Upgrades, Used Products & Service Warranties
Axiometrix Solutions offers a limited one year warranty on all Audio Precision product upgrades and used product sales. All Service is warranted for 90 days. Terms and conditions are
identical to the New Product Limited Warranty set forth in Section 9 with the exception of the term of the warranty. An upgrade does not invalidate an existing New Product Limited
Warranty on the original product.

Warranty Exclusions
Seller does not warrant that the operation of its hardware, licensed software, or firmware shall be uninterrupted or error­free. ALL WARRANTIES ARE VOIDED AND INVALIDATED IF ANY
UNAUTHORIZED REPAIRS OR MODIFICATIONS TO THE HARDWARE OR SOFTWARE PRODUCTS ARE UNDERTAKEN OR ANY UNAUTHORIZED PARTS ARE USED. Seller’s limited
warrantiesshall not apply to defects resulting from (a) improper or inadequate maintenance or calibration, (b) software or interfacing supplied by someone other than Axiometrix
Solutions used in combination with Audio Precision products, (c) unauthorized modification, repair, or misuse of Audio Precision products supplied by Axiometrix Solutions, (d)
operation outside of the environmental specifications for the product, or (e) improper site preparation, installation or maintenance. Warrantee must promptly notify Seller in writing of
any claim under this limited warranty and pack and ship the non­conforming hardware, licensed software, or firmware according to Seller’s instructions. Warrantee will be responsible
for payment of all inbound shipping, customs, duties and taxes in connection with any warranty service.
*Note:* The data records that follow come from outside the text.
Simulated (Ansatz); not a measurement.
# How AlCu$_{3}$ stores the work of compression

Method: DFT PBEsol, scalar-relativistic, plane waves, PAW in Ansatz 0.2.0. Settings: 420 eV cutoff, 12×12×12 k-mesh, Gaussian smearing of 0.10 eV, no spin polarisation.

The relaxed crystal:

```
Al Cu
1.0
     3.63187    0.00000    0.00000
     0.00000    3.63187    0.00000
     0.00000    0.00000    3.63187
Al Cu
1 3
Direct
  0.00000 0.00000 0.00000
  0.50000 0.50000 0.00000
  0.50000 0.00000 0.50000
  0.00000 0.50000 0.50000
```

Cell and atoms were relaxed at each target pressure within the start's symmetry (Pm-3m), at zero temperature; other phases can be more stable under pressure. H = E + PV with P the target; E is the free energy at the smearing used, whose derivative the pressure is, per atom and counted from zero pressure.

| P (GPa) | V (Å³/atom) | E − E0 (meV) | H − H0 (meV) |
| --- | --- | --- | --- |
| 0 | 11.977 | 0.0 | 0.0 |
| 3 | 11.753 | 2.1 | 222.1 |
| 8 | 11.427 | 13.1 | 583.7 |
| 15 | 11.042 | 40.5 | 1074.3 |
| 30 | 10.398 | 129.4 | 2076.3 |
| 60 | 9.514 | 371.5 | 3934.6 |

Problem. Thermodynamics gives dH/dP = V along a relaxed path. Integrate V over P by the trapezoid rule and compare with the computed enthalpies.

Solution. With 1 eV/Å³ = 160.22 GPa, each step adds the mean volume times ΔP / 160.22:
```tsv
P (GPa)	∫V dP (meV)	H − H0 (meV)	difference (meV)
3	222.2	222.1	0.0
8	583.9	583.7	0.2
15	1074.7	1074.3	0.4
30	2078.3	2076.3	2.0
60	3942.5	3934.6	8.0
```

DISCLAIMER OF ALL OTHER WARRANTIES
THE LIMITED WARRANTIES SET FORTH ABOVE ARE EXCLUSIVE, AND NO OTHER WARRANTY, WHETHER WRITTEN OR ORAL, IS EXPRESSED OR IMPLIED. SELLER
SPECIFICALLY DISCLAIMS THE IMPLIED WARRANTIES OF MERCHANTABILITY AND FITNESS FOR A PARTICULAR PURPOSE.

Buyer’s Remedies
Seller will, at its option, either repair or replace its non­conforming goods and software. In the alternative, at Seller’s option, Seller may reimburse Buyer that portion of the amount
actually paid by Buyer for the non­conforming goods or software, less an allowance for Buyer’s use of the goods and software based on straight­line depreciation over a period of five
years.

Limitations on Buyer’s Remedies
IN NO EVENT SHALL SELLER BE LIABLE FOR ANY INCIDENTAL OR CONSEQUENTIAL DAMAGES ARISING IN ANY WAY FROM THE SALE OR DELIVERY OF GOODS OR SOFTWARE
OR ANY OTHER BREACH OF CONTRACT BY SELLER OR OTHER THEORY OF RECOVERY ASSERTED BY BUYER. The limitation of Seller's liability is applicable to any and all
claims or theories of recovery, including without limitation breach of contract, breach of warranty (expressed or implied), negligence, or strict liability.

Limitation on Time to Bring Action
Any action for Seller's breach of its limited warranty or any other breach of contract must be commenced by Buyer within one year after the cause of action arises.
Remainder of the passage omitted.